Halimah Mohd Said


IT’S not difficult to get one million people to petition for the reinstatement of the teaching of Science and Maths in English (PPSMI) in the national education system when the issue is close to the people’s heart and the arguments for the policy seem compelling enough.

The popular reasoning is that because the huge knowledge base of these two subjects is in English, students who are taught in English are better equipped to understand the concepts and handle the subjects academically. Added to this is the thinking that English language proficiency will be enhanced and communication skills improved as students are widely exposed to English in Science and Maths classes. Their command of the international language, it is argued, will stand them in better stead in their future careers.

Surreptitiously appended to the PPSMI petition is the call for parents to be given the right to choose the medium of instruction which best suits their children’s needs. The proponents of education in English argue that, in addition to the national schools in Bahasa Malaysia, Chinese schools in Mandarin and Tamil schools in Tamil, there must be national schools in the English medium. The country has only to gain from a liberal education policy which produces school leavers fluent in English, they add.

Being academically qualified in English language, literature and linguistics and professionally trained to teach these subjects in schools and universities for more than thirty years, I would be the first to list the virtues of an English education. There’s no doubt that at the personal level, a good command of English allows access to tremendous information and knowledge, and builds the confidence to communicate effectively in speech or writing wherever English is the operating language.

However, I would not hesitate to support the development of Malay as a modern language of knowledge and communication, of science and technology. Having instituted Bahasa Malaysia as the national and official language to forge the educational agendas of nation-building, national identity and unity, the Razak Report and the Rahman Talib Report formalised in the Education Act of 1961 firmly established Bahasa Malaysia as the medium of instruction in national schools and its teaching in national-type schools.
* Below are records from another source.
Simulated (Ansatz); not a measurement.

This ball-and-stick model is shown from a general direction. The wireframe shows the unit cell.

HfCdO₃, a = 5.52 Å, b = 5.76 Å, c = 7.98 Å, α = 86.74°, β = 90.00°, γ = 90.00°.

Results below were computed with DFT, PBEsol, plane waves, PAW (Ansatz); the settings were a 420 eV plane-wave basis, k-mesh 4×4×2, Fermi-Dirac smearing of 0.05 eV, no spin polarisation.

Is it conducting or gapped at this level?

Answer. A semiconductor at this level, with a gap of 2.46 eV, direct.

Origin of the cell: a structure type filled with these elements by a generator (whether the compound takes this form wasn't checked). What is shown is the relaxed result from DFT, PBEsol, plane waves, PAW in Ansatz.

As a result of concerted efforts to ensconce education in the national language since the 1960s, Malay has grown from its status as the lingua franca of everyday communication to the formal language of administrative, academic and literary discourse. Through the work of Dewan Bahasa dan Pustaka, its vocabulary, spelling system, grammar and pronunciation have been modernised and standardised to a level that has not been achieved even by the English language. To meet with advancements in the major fields of knowledge, terminology in Malay has been growing by leaps and bounds enriching the language further.

Malaysians who doubt the ability of the national language to deliver a sound education system in all academic subjects including Science and Maths must be reminded of the giant step taken to establish Universiti Kebangsaan Malaysia in 1970. Since then UKM and other public universities have continuously produced graduates educated in Malay. They are among the country’s outstanding academicians and professionals who effectively add value to the national treasury of skills and expertise.

Parents who think that Science and Maths can only be effectively taught in English must be reminded of the basic pedagogical principle that among young children, concepts and notions are best acquired in the mother tongue or language of constant exposure in the school system viz Bahasa Malaysia. If they want their children to be educated in English there is a wide choice of private schools, colleges and universities to choose from at home and abroad.

It is a fallacy to link the abolition of PPSMI to the falling standards of English or to argue that learning Science and Maths in English will boost proficiency in the language. Even among those educated in English, it is not the scientists and mathematicians who are the most articulate but rather, those educated in the humanities. It is subjects like English Literature, History, Economics and Law which provide ample opportunities to read, speak and write in English.

What the proponents of English must urge for is the total revamp of the English curriculum, including the syllabus and teaching methodology. If the teaching of existing subjects in English runs contrary to the national education policy, the Education Ministry must seriously consider bringing in English Literature as a strong component in the English curriculum.

Rather than adopt the hop, skip and jump strategy when handling important educational issues, concerned parents must synergise with teachers, English Language Teaching/ Learning experts and ministry officials to propose a fresh model for ELT benefiting both teachers and students in the short and long terms.

A much lamented issue is the insufficient number of trained English language teachers and that those assigned to teach English are themselves not proficient in the language.

Rather than be circular and heap blame on the poorly qualified English teachers who teach their children, parents must get around this issue and press the government to provide continuous in-house training to bring teachers’ language proficiency up to par. Teachers must also be weaned off outdated language teaching techniques and be retrained in innovative methods of effective language teaching.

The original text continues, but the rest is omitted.